I've worked for editors/bosses who prefer phone interviews to save time and money, believing personal meetings are an extravagance. I know I could never have told this story as effectively if I hadn't interviewed Joe and some of the other sources for the story in person.  

As Joe and I walked through the deserted and eerily quiet box-like building, memories of the occupation he led came flooding back to him. At the end of one corridor, he talked about how he and the other Black Organization of Students (BOS) members fastened chains to the door handles. We visited an auditorium that had been their main meeting area and a tiny room where the switchboard (which the students had learned how to use) had been located. In an upstairs conference room, Joe recalled the group taking a graduate student hostage, only to realize he was missing just a few hours later. That nugget led to a sidebar and later an entirely different piece (titled “Vietnam War posters” in the Activism section of this website).

It was clear that Joe had battled some demons since the 1969 takeover; Joe didn't receive his undergraduate degree until 1980 and was admitted to the law school, but hadn't earned his law degree until 1993, well into his 40s. An obstacle may have been his arthritis, but he hinted at some other things.

Joe joked that he had spent four decades of his life connected to Rutgers in some capacity, but there was a twinge of regret in his voice. After the tour, we headed crosstown to his favorite soul- food restaurant. During dinner, Joe let his guard down a little more and offered insight and perspective that only comes with the passage of time: “We thought we were making the city a far better place. In some respects, we did, but in other respects, we didn't accomplish much at all. But I can safely say that we made Rutgers a far better place, and that counts for something.”  
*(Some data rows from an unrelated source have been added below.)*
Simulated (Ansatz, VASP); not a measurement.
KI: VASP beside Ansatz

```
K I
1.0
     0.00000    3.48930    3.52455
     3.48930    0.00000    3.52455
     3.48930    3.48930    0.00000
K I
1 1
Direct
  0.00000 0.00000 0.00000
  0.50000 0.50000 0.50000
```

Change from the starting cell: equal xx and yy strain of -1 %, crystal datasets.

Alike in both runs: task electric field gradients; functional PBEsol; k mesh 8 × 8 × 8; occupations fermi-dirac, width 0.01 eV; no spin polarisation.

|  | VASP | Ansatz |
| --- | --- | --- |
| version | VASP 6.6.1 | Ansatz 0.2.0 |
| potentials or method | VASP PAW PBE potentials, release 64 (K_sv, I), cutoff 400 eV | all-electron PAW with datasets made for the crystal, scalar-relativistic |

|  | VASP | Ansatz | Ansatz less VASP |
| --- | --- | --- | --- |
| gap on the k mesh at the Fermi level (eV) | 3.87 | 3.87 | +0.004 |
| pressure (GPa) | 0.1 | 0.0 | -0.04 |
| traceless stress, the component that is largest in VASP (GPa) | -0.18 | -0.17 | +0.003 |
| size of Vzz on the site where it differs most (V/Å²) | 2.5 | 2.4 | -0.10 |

To that point in my Rutgers Magazine career, I had written almost 20 cover stories, and no one story deserved the cover more than this one, for its drama, game-changing consequences, the milestone it marked, and simply because it had never been told in the magazine before. The cover chosen was an art professor surrounded by fake baby chicks used in a painting. A nice, cute image, but not exactly the compelling cover subject the readership or the black students deserved. While the Rutgers brass always made a huge deal out of recognizing the takeover's anniversary — when push came to shove—baby chicks trumped the impact that the event had on the thousands of minority students who came after.  

By the time I dropped Joe off at his house in the South Ward, I think we genuinely liked and respected one another, and felt it had been a productive evening. A year later I heard that Joe had died. I, for one, will never forget him, and Rutgers shouldn't either.